When I turn the wheel the pitman arm does not move untill I feel resistance in the steering wheel.

I am going to look at the lash adjuster and see how much play is in there but I fear a new gear box might be in order:bawling:

Maybe the time has arived to install power steering?:rolleyes:
 
Please pull the drums off that thing and see if there is a leaky wheel cylinder, a blown out grease seal or a stuck wheel cylinder, backwards shoes or worn shoes (that one would be the opposite of the direction of pull) before you get too set on new steering boxes and so on. I have had boxes over the years with a whole lotta play and never really noticed the kind of pull you are speaking of. You will find wandering, the occasional road groove grab, maybe even a shimmy that won't stop until you slow, but not that much pulling when you apply the brakes.
 
Discussion starter · #11 ·
I have 2 different problems going on and I plan to pull the brake drums asap and check to see if the pads are switched around.

The steering is another matter that magnifies the overall handling problems of the car.

With the wheels on the ground you can turn the steering wheel side to side and see the shaft turning into the grear box but the wheels do not turn and looking into it further the other night the pitman arm does not move either.

That is why I believe the steering box is at fault for the "steering problem"

Now add the braking problem and loose steering and it gets real fun to control the car under braking.

For example when you hit the brakes the car pulls hard to the right and when you go to react and try to correct it the play in the steering causes your reaction time to be greater then it would be if the steering was tight:cool:

Lots of new things on there way soon (new headers, plug wires, fuel sending unit, etc..) and I will try to take pics and post them after we get them done:cool0010:
 
Discussion starter · #12 ·
Got all the brake drums off and everything looks ok. No leaks and the pads are on the correct way on all four.

Now if you push the brake pedal down with the drums off I noticed the only wheel cylinder that moves is the one that has been known to lock the wheel when you hit the brakes.....I would think that all the wheel cylinders would move at least a little when the brake pedal is pushed right?

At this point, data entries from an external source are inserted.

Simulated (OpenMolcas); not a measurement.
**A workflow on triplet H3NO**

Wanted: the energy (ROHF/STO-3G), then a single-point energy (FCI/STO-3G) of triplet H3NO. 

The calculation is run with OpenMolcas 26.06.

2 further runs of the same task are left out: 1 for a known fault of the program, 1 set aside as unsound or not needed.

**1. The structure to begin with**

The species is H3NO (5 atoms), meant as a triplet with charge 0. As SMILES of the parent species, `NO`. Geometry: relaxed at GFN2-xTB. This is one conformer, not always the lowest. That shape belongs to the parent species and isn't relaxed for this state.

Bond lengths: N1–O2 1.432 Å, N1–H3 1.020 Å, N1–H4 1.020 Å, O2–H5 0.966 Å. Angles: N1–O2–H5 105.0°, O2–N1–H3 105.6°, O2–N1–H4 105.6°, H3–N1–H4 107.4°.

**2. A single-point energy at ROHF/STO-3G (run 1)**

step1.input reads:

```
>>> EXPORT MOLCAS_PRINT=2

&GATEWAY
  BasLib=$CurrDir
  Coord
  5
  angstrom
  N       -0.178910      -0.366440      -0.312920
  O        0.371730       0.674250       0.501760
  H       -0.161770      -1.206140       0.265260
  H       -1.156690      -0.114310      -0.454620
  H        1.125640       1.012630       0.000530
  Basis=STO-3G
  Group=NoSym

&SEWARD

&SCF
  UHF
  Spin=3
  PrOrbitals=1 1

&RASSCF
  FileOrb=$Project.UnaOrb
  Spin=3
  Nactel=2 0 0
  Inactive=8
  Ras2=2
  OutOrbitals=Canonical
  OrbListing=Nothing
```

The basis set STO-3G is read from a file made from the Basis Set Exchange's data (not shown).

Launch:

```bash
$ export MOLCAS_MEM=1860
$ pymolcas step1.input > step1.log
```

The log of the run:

I know they work because with the pedal pushed and tires on I could not turn the other ones.

Any ideas?
 
Right.....

They should all move somewhat unless they are restricted. The easiest will move first, especially if you have an old stock master cylinder. They only had one line out to a distribution block. The one that gets the first flow is the left front.

You could try taking one drum off at a time and see if the one off moves. Most likely what you have is one up front with stuck wheel cylinder pistons. Keep in mind what you see or feel while turning a wheel by hand is different than what you get under load. If one cylinder is dragging it will mess up the works. You will have one cylinder that does not return properly and thus becomes the first to come out when you hit the brakes. It is actually somewhat of a coordinated effort. That is why if you have one shoe out of adjustment, you end up with similar results.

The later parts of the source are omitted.